Hi,
I had CUDA 11.8 running on an Geforce RTX 3090 for a long time, but at some timepoint it stopped working - I am unsure when, maybe it corresponds with an upgrade to Ubuntu 22.4, but I am unsure.
I am using the 535 Nvidia driver and CUDA 11.8 (this is necessary). Nvidia-smi and NVCC --version runs great on the host, but when I spin up a docker container with this command:
sudo docker run --rm --gpus all nvidia/cuda:11.8.0-devel-ubuntu22.04 nvidia-smi
I get the infamous “Failed to initialize NVML: Unknown Error” error.
Interestingly, if I spin up the container like this:
sudo docker run --rm --gpus all --device=/dev/nvidiactl --device=/dev/nvidia0 nvidia/cuda:11.8.0-devel-ubuntu22.04 nvidia-smi
everything works.
Unfortunately, I use premade software and I don’t think I can change its environments. I don’t really understand what’s happening here. If I attach to both of the above containers, the /dev/ folder looks identical…I guess somehow docker does not automatically attaches my GPU (there is only on RTX 3090) correcly, but I can somehow attach it manually. I also need both device entries above - the reason for that also eludes me.
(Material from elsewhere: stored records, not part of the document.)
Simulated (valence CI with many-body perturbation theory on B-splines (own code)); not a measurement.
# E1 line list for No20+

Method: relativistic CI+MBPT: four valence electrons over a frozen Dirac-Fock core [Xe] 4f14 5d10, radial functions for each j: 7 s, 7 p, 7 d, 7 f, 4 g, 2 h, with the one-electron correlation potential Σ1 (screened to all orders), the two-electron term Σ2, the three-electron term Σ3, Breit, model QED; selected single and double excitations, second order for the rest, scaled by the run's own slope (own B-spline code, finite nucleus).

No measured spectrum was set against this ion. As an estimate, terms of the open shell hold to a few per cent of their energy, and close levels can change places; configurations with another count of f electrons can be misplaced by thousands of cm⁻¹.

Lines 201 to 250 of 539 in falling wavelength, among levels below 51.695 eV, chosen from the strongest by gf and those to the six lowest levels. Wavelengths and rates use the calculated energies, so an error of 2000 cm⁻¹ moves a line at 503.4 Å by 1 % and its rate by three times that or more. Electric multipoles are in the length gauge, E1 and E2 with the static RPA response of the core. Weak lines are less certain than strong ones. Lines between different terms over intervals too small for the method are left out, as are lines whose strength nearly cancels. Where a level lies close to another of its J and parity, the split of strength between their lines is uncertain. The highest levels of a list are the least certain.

Any help is greatly appreciated, I am dealing with this problem already for hours 🤯
Best
Jan
PS: My nvidia-container-toolkit version ist 1.14.5.
@Robert for moving the thread in the right forum.
Unbelievable, but after more than 2 days of trying everything, it now works. I installed a previous version of nvidia-container-toolkit - which did not solve the problem. But after updating it via apt-get everything worked.
I have no idea why, as I reinstalled Nvidia driver, CUDA and the toolkit multiple times with various combinations over the last days 🤷♂️ So the problem is solved for me. I don’t know how and I hope it better never comes back.
Thanks for anyone reading it so far…
I’m sadly getting this error now:
If I run nvidia-smi in the terminal I get:
henry@valhalla:/etc/docker$ nvidia-smi
Wed May 1 17:26:09 2024
+-----------------------------------------------------------------------------------------+
| NVIDIA-SMI 550.54.15 Driver Version: 550.54.15 CUDA Version: 12.4 |
|-----------------------------------------+------------------------+----------------------+
| GPU Name Persistence-M | Bus-Id Disp.A | Volatile Uncorr. ECC |
| Fan Temp Perf Pwr:Usage/Cap | Memory-Usage | GPU-Util Compute M. |
| | | MIG M. |
|=========================================+========================+======================|
| 0 NVIDIA GeForce RTX 4060 On | 00000000:01:00.0 Off | N/A |
| 0% 42C P8 N/A / 115W | 1MiB / 8188MiB | 0% Default |
| | | N/A |
+-----------------------------------------+------------------------+----------------------+
| 1 NVIDIA GeForce GTX 1080 On | 00000000:81:00.0 Off | N/A |
| 24% 42C P8 8W / 180W | 1MiB / 8192MiB | 0% Default |
| | | N/A |
+-----------------------------------------+------------------------+----------------------+
+-----------------------------------------------------------------------------------------+
| Processes: |
| GPU GI CI PID Type Process name GPU Memory |
| ID ID Usage |
|=========================================================================================|
| No running processes found |
+-----------------------------------------------------------------------------------------+
But in docker I get:
henry@valhalla:/etc/docker$ docker run --rm -ti --runtime=nvidia -e NVIDIA_VISIBLE_DEVICES=all ubuntu nvidia-smi -L
Failed to initialize NVML: Unknown Error
Help!